Creed is simultaneously an end and continuation to the Rocky series. Here, the mantle has been passed down from Rocky Balboa (Sylvester Stallone) to Adonis Johnson (Michael B. Jordan), so you can be rest assured that there will no longer be sequels featuring an age-old Rocky coming out of retirement for one last fight. What remains of the old Rocky franchise is perhaps the biggest draw of the Rocky films as a whole, and that is, the fighting spirit portrayed on-screen. As a sports drama, the Rocky films have always relied on an emotional relationship between the audience and the film’s protagonist, Rocky, in order to deliver a compelling story which allowed audience members to grow alongside Rocky. Rocky’s wins and losses weren’t his alone but also ours. Creed continues this narrative tradition but brings in a whole new cast of characters and story, so while there is a nostalgic pull to Creed, the film is otherwise completely fresh and welcoming.
Creed is centered on Adonis Johnson, the illegitimate child of Apollo Creed (Carl Weathers) and his struggles to become not just a professional boxer at the top, but a professional boxer who is free from his father’s dominating shadow. Adonis shows a penchant for fighting as soon as the film begins, with director Ryan Coogler brutally capturing a young Adonis assailing a bully; the setting is juvenile hall, and the crowd of imprisoned young boys watching and cheering the fight on will be visually echoed later by the crowd around the professional boxing ring.
Johnson’s life begins to take a turn for the better when Apollo’s wife, Maria (Phylicia Rashad), adopts the young Johnson. Fast forward nearly two decades later and Johnson has stepped up from fights in juvenile hall, to underground fights in the backwaters of Mexico. Close-up shots reveal that the same Johnson is still present and that while he has certainly grown, his fighting spirit certainly hasn’t diminished, and he proceeds to wipe the floor with his opponent. What ensues afterwards is a comedic-shot of the next day; the revealing of Johnson working a white-collar job. Dissatisfied with a desk job, however, Johnson quits in order to pursue life as a professional boxer and his journey takes him from L.A., to the gritty streets of Philadelphia, where the rough youth hopes to be trained by his father’s former rival, Rocky Balboa.

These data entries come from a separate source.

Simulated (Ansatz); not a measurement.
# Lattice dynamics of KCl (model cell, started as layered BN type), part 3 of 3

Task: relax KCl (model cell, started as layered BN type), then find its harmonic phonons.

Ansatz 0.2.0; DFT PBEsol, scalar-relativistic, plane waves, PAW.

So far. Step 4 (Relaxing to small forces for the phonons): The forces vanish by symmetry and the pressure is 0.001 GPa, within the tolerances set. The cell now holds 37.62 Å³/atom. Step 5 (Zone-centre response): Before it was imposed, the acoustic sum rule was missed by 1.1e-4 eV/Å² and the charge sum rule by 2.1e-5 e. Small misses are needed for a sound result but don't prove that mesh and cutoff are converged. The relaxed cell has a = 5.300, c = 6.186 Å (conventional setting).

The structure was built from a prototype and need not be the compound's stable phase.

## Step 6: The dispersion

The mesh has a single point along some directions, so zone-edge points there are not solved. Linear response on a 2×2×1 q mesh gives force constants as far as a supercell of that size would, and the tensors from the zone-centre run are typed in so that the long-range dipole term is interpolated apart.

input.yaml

From the outset, screenwriters Ryan Coogler and Aaron Covington give Creed a bit more depth than its past predecessors by way of Johnson’s personal history to Apollo and by extension the previous films. When Johnson tells his mother of his leaving for Philadelphia, Maria can’t help but berate him out of worriedness, as she fears for his life. The boxing world, with its cuts, bruises, and loss of blood, is never a luxurious one and this is a sentiment which rings ever true for Johnson, who is making the move from a wealthy upper-class life to a low-down boxer, something his more seasoned opponents don’t let him live down. Johnson’s personal stake in boxing make it more than a sport that is physically taxing but emotionally as well. For Johnson, boxing is a personal way of life that also allows him to cope with the fact that his father was never there; for others, who remind Johnson, boxing is a way of life that would otherwise mean dying in the ghetto. The warnings placed early on in for Johnson for how boxing will take a toll on his life are more than false precautions for the sake of setting up drama but are later carried out, forcing Johnson through necessary perils that push his characterization, thus, the personal growth of the previous Rocky films are here except this time around, it’s more nuanced.
Another major aspect of the Rocky films was its soundtrack, primarily the main Rocky theme composed by Bill Conti, which does return here in the form of remix and sampling. The remix and sampling of the Rocky theme in Creed is another manner in which Creed is both beholden to the older Rocky franchise while pushing the film into a newer realm. The soundtrack in Creed is one which reflects the character’s own personal taste in music and to this extent consists of hip-hop and trap inspired songs, including the main theme. The music, especially for the training montages or for Johnson’s final battle, inspire Johnson as much as they also pulse and pump up the audience as well, intertwining the experience of watching Creed with Johnson’s growth as both a person and a boxer.
While Sylvester Stallone is heavily featured in the film as a supporting character, his role in Creed isn’t one of dominance but neither is it one of passivity. Balboa still has his own inner demons to face, and the arrival of Johnson force him to reconcile with his past. In Creed, Stallone plays Balboa with the air of an old master, who quietly accepts the end of his time while leaving something behind, in this case his boxing techniques; it’s a graceful bow out for Stallone and the character of Balboa.
While Creed does employ several techniques which constantly recall the Rocky franchise, the best perhaps being one where Johnson shadowboxes his father over a projector screen displaying the iconic battle between Balboa and Apollo, Creed isn’t tied down by a force of nostalgia so much as it acknowledges its predecessors, before forging onto the future. Michael B. Jordan plays Johnson with the same air of charisma and under-dog charm that Stallone held as a young Rocky and so for Johnson, the future looks very bright.